[Alumni-chat] Re: Co-op then and now
Lauren Page
lirazel at theworld.com
Tue Sep 4 23:23:41 EDT 2007
>>Re: Co-op then and now
It seems to me that the market for co-op-type jobs has changed dramatically.
Now, internships are commonplace, but I don't get the impression that this
was true in the past.<<
Jonah<<
I've been meaning to reply to one of these co-op messages, and this is
perhaps as good as any other.
I tried once or twice over the past 18 years to get my employer, a software
company here in MA, to take Antioch students as interns. The following
problems arose:
1) They're a software company. Antioch has no computer science program.

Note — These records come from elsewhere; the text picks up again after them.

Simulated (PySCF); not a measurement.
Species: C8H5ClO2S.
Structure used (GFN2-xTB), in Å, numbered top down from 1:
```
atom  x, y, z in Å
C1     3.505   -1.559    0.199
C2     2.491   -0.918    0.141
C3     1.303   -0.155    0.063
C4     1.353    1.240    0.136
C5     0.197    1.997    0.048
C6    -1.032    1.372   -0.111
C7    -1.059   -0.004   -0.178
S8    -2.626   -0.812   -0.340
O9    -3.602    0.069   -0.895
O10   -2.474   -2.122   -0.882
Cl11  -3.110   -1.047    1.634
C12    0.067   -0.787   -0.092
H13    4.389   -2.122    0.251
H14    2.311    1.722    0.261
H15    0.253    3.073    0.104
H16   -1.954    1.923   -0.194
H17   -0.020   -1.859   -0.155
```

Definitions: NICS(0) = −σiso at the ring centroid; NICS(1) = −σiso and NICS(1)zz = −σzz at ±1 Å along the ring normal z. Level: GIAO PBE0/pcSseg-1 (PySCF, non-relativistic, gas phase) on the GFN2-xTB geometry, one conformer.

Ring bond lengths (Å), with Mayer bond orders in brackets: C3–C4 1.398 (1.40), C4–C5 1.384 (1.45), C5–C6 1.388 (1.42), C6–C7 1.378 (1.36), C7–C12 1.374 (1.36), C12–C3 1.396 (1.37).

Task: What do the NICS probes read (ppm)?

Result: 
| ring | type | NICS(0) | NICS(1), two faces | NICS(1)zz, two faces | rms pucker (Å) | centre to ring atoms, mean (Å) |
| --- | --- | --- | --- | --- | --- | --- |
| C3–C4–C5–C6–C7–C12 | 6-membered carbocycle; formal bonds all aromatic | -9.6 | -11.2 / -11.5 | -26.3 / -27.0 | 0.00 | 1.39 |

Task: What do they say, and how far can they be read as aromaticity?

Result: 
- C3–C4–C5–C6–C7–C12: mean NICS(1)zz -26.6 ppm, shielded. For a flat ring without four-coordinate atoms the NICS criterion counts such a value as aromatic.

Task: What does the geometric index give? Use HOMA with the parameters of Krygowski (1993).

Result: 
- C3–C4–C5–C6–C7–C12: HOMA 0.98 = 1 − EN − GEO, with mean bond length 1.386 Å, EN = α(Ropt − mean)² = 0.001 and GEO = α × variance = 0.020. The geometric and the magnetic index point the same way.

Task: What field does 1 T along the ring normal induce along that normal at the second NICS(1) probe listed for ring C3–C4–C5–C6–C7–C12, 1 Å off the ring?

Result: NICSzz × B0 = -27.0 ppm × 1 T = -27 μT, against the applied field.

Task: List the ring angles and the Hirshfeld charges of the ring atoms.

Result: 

2) On the business side, Antioch has no business program. (I believe my own
liberal arts diploma gives the lie to this, but try convincing an MBA that
"business" is a liberal art!
3) Whereas Northeastern was Antioch's only major competitor in co-operative
education when I attended in 1973-1977, every school around here now offers
internships, and many require it. Worcester Polytechnic and Bentley, to
name just two, often place interns at this company.
Thus, while the internships were available and the pay was good, there was
no positive reason why a software company should care about an Antioch
intern when the matter was brought to them by someone not very high in the
hierarchy, especially when that student would not be majoring in any of the
areas they perceived as valuable. No value in training this person, because
the chances of them returning to work for them later were nil.
I'm afraid the situation was not helped by the approach of the co-operative
education folks the last time I tried this, who sent me a form they wanted
to get back before they'd talk to me or anyone else. The first question on
it was not, "What could a student learn from working for your firm for four
months?" but "How much does it pay?" Now the way internships worked was
that my manager or some other manager would have to have "head count" for an
intern, but the salary and duties were based on the manager's need, not a
simple "here's the job, and here's the pay." So the "how much" and "what"
questions were unanswerable unless a manager could find the wherewithal to
fund an internship, for their own purposes.
Finally, a lot of "internships" were really summer jobs for the children of
Corporate Important People. I even once had the edict come down, "The boss'
boss' daughter needs an internship--think of something for her to do."
If I'd been a manager, I might have done something about this--but I never
wanted to manage others, just projects, and after 18 years the Business
Powers That Be decided that I was too expensive myself!